Where does this leave us?

  • We’ve just added hundreds of millions of people to the global economy in barely a few years. Many of their skills are fungible with the developed world worker and often at a minuscule fraction of their living costs. We’ve also pulled a vast proportion of the world out of dire poverty. This is shown in graphical form by “The “Most Important Chart in The World” from Branko Milanovich. It shows income increases from 1988–2008. The picture is great for the global bottom and middle, bad for the top 75–95% (DM middle classes) and awesome for the top ~1%.
  • Steven Pinker’s optimism about the rise of the global poor is justified: half the world is now ‘middle class’ or wealthier. But, I read a good article in Foreign affairs on the unintended consequences of EM rising so rapidly out of poverty & infant mortality before they have the urban infrastructure to support it. By 2030, the global population of slum-dwellers is expected to reach 2 billion people. Declining infant mortality means that, by 2035, more sub-Saharan Africans will be reaching working-age every year than the rest of the world combined. But possibly without the jobs or infrastructure to support them. All this obviously means accelerating emigration: between 1990–2013 the number of economic migrants leaving sub-Saharan Africa increased 6x. Here’s an excellent Time article on the human drivers of African emigration. This trend, and the substantial European political backlash, is going to be here for a REALLY long time. ‘We succeeded in reducing child mortality, but we forgot about what to do with those children once they become young men and women.’

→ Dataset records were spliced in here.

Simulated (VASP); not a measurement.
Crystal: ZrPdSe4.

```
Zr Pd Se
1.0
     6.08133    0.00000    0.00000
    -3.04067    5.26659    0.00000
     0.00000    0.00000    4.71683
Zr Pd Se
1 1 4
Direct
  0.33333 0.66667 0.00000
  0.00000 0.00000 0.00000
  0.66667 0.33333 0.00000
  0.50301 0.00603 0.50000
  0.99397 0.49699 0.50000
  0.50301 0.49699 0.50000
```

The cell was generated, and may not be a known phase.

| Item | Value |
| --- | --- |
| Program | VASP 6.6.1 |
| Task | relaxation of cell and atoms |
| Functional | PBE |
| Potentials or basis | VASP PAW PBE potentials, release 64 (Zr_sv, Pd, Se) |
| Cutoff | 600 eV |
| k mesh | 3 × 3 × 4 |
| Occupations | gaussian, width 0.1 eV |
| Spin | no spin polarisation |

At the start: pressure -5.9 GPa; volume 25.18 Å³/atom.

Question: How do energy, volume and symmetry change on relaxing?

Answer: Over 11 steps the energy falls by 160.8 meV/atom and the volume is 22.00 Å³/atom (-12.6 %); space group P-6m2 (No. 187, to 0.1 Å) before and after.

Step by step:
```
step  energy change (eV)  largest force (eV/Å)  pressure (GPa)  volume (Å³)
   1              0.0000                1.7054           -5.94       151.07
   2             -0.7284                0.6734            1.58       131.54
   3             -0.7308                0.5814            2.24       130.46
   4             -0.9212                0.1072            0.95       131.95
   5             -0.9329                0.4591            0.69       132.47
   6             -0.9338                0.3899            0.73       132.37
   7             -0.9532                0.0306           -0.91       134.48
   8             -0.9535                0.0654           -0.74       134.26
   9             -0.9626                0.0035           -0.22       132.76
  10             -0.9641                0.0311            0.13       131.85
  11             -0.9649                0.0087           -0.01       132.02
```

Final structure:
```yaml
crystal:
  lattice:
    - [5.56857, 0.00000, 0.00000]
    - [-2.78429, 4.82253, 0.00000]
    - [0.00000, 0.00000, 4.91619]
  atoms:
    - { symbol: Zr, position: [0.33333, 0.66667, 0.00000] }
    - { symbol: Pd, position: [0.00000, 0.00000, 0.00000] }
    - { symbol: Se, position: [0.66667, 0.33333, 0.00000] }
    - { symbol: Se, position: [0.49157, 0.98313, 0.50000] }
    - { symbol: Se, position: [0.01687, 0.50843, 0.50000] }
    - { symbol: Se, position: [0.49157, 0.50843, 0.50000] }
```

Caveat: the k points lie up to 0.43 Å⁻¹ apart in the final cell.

  • Meanwhile the economic center of the world is shifting Eastwards. McKinsey estimates: ‘nearly half of global GDP growth between 2010 and 2025 will come from 440 cities in emerging markets — 95% of them small and medium-sized cities. 46 of the global top 200 cities will be in China by 2025.’ They have the cities, they have the people and they increasingly have the skills.
The world is shifting Eastwards. Source: Connectography.
  • In the developed world, the information economy has made our system increasingly winner-takes-all, further eroding the position of the developed middle class and knowledge worker. This impacts traditionally higher income populations as well, through “elite overproduction”- a term coined by Peter Turchin. ‘Every year U.S. law schools churn out about 25,000 “surplus” lawyers, many of whom are in debt….. The number of newly minted MBAs has expanded even faster than law degrees.’ Disgruntled elites are a root cause of historical instability.
  • As Pettis has observed, the small number of disproportionate winners haven’t been returning profits to workers. Even when unemployment was low, wages were still depressed. The NYT wrote a well-researched piece about America titled “Why do we pay people so little?” You’d think the solution is, well… “pay people more”…..
  • …..The rub is that rising wages will make American workers even less globally competitive, raising the temptation to further offshore production and discouraging foreign investment. Pettis’ suggestion is capital controls: if the free movement of capital is the cause of many of these imbalances (which Tyler Cowen suggests it is), then restrict its movement. This is obviously not at all easy to do.
  • Put extremely simply, globalization means that money is more mobile than people, especially poor ones. This was beautifully articulated by Jonathan Malesic in his essay on the drinking culture of rural America. “Our economic system depletes communities, and you can gain wealth and status within it if you’re willing to pull up your own roots again and again, even living suspended in the air, while others, more firmly planted, wither together.” Global inequality keeps being exacerbated by the shift from rural to urban, with younger, richer, smarter and more ambitious people moving to the cities. And then marrying people like themselves, doubling their incomes, and spending disproportionately more on education. Maybe our current circumstances reverse that a little, but I’m not confident.
  • I see the “casino economy” mentality demonstrated in the public rise of hyper-fortunate entrepreneurs, venture capitalists and social media influencers. These roles are now both ubiquitous sources of career advice and the focus of many young people’s ambitions. But these are mostly lottery-like propositions; they won’t sustain a middle class. Moreover, digital skillsets are easily transferable to lower-cost countries. They will also largely become obsolete at an ever-accelerating pace over our lifetimes. “Learn to code” may not be great long-run advice. Localized skillsets seem to be the solution, but ‘local knowledge worker’ isn’t something that seems especially lucrative. It points me to roles like specialized in-person sales, ‘trades’ and community lawyers. Demographics mean demand for nurses is secularly rising, but these are mostly low-paid roles.
Source: XKCD
  • The pervasive sense of precarity and uncertainty has been further exacerbated by the ubiquity of conflicting information and social media polarization. Meanwhile the central authority of religions have been replaced by myriad competing ideologies, both political and cultural. That’s obviously a much larger topic and I wrote about it here.

Postscript: Blimey! Where’s the optimism? If I have a Utopian solution it’s based on a radical proposition; I remain convinced by Sebastian Junger’s book Tribe that reorganizing our immediate environments around “Dunbar’s number” groups of ~150 people is critical for mental health and happiness. Closer local connections in self-sustaining ‘village economies’ provide an alternative to infinite global competition. That’s a thought for another article on another day.